Sen. Mitt Romney — who heads a Senate foreign relations subcommittee on the Middle East — praised the U.S. strike Friday that killed a top Iranian general but also called on the Trump administration to articulate “a coherent strategy for protecting our security interests” there.
Meanwhile, Utah’s only Democrat in Congress, Rep. Ben McAdams, said he, too, wants to see a coherent strategy and vowed, "I will not put American soldiers in harm’s way without a clear plan and unless the risk is warranted.”
Romney, R-Utah, said, “Qassem Soleimani was a depraved terrorist who had the blood of hundreds of American servicemen and women on his hands, and who was doubtlessly planning operations to further harm our citizens and allies. We remember and honor the sacrifice of those servicemen and women, and we commend our brave troops and intel officers who carried out this successful mission."
Soleimani was commander of Iran’s Islamic Revolutionary Guards Corps and was the architect of its interventions across the Middle East. He was killed in a drone strike early Friday that was approved by President Donald Trump, the Pentagon said.
Romney also said that in a time of increasing tension in the region, the United States must take necessary steps to protect its interests and personnel there.
“With ever-increasing challenges confronting us in the Middle East, it is imperative that the U.S. and our allies articulate and pursue a coherent strategy for protecting our security interests in the region,” Romney said. “I will be pressing the administration for additional details in the days ahead.”
McAdams gave a mixture of praise and concern in his statement.
“A terrorist who plotted against and killed Americans has received justice,” he said. “I share Utahns’ concerns today about what this action means for our men and women in the military who put their lives on the line to defend America and our freedom. Our reaction as a country must be to come together, not as Republicans and Democrats, but as Americans.”
He added that he will be analyzing the information and intelligence regarding the evolving situation and asking questions about the strategy. “We must ensure there is a coherent and long-term strategy to protect the United States and to protect freedom abroad,” he said. "I will not put American soldiers in harm’s way without a clear plan and unless the risk is warranted.”
Sen. Mike Lee, R-Utah, issued a short statement. “The death of Qassem Soleimani is a big victory for the safety of the American people. As always, I am anxious to learn about the legal justification for this action, and look forward to being briefed by the Pentagon and the White House.”

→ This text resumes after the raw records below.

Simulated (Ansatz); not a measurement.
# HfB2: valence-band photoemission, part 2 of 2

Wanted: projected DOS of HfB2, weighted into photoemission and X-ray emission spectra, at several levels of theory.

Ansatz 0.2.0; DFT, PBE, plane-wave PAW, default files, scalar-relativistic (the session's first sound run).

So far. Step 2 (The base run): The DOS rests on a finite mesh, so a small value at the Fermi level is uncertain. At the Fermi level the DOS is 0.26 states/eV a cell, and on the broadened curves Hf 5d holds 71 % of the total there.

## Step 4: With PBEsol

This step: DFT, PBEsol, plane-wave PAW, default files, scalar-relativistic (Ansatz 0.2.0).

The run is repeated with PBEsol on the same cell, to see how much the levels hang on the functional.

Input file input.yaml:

Rep. Chris Stewart, R-Utah, a member of the House Intelligence Committee, tweeted out support for the strike, and also issued a warning for Iran to be careful in its next steps.
“I want to thank @POTUS for his decisive leadership as well as the brilliance of our intelligence & military forces,” Stewart tweeted. “Soleimani was a terrorist who was responsible for hundreds of American deaths & creating chaos & instability in the region. The world is a safer place without him.”
Stewart also issued this warning in a tweet: “Iran needs to be careful in their next step, for we will continue to be committed to defending American lives in the region.”
Rep. John Curtis, R-Utah, a member of the House Foreign Affairs Committee, also praised the strike but sought more information from the administration.
“Qassem Soleimani was responsible for the deaths of hundreds of Americans in Iraq and elsewhere; the State Department puts the official figure at 603. With reports of Soleimani actively plotting more attacks against the United States, the president acted decisively to protect countless lives including our service members, diplomats, and everyday citizens," he said in a statement. "I expect someone from the administration to brief myself and my colleagues on the House Foreign Affairs Committee as soon as possible.”
Rep. Rob Bishop, R-Utah and a member of the House Armed Services Committee, did not immediately respond to a request for comment.
A drone killed Soleimani as he was leaving Baghdad International Airport. It was launched after pro-Iranian demonstrators earlier this week marched on the U.S. Embassy, trapping personnel inside and destroying a reception area.
U.S. Ambassador to Iraq Matthew Tueller, who is from Utah, was out of the country on personal leave at the time of the embassy protests, according to the State Department.
Tueller is a career diplomat who previously served as ambassador to Yemen and to Kuwait. A graduate of Brigham Young University and Harvard, he speaks fluent Arabic.
“Our relationship with Iraq remains a critical one for the national security interests of the United States," he testified. “However, let me stress from the outset that there will be no greater priority for me than the safety and security of all Americans residing in Iraq.”
Nationally, the strike sharply divided congressional leaders along party lines.
According to House Speaker Nancy Pelosi, D-Calif., the strike was carried out “without the consultation of Congress.”
“American leaders’ highest priority is to protect American lives and interests,” Pelosi said in a statement. “But we cannot put the lives of American service members, diplomats and others further at risk by engaging in provocative and disproportionate actions. Tonight’s airstrike risks provoking further dangerous escalation of violence.”
Another Democrat, Sen. Tom Udall of New Mexico, accused Trump of bringing the nation “to the brink of an illegal war with Iran.”
The New York Times also reported that the decision to kill Soleimani was one that Presidents George W. Bush and Barack Obama had rejected, fearing it would lead to war.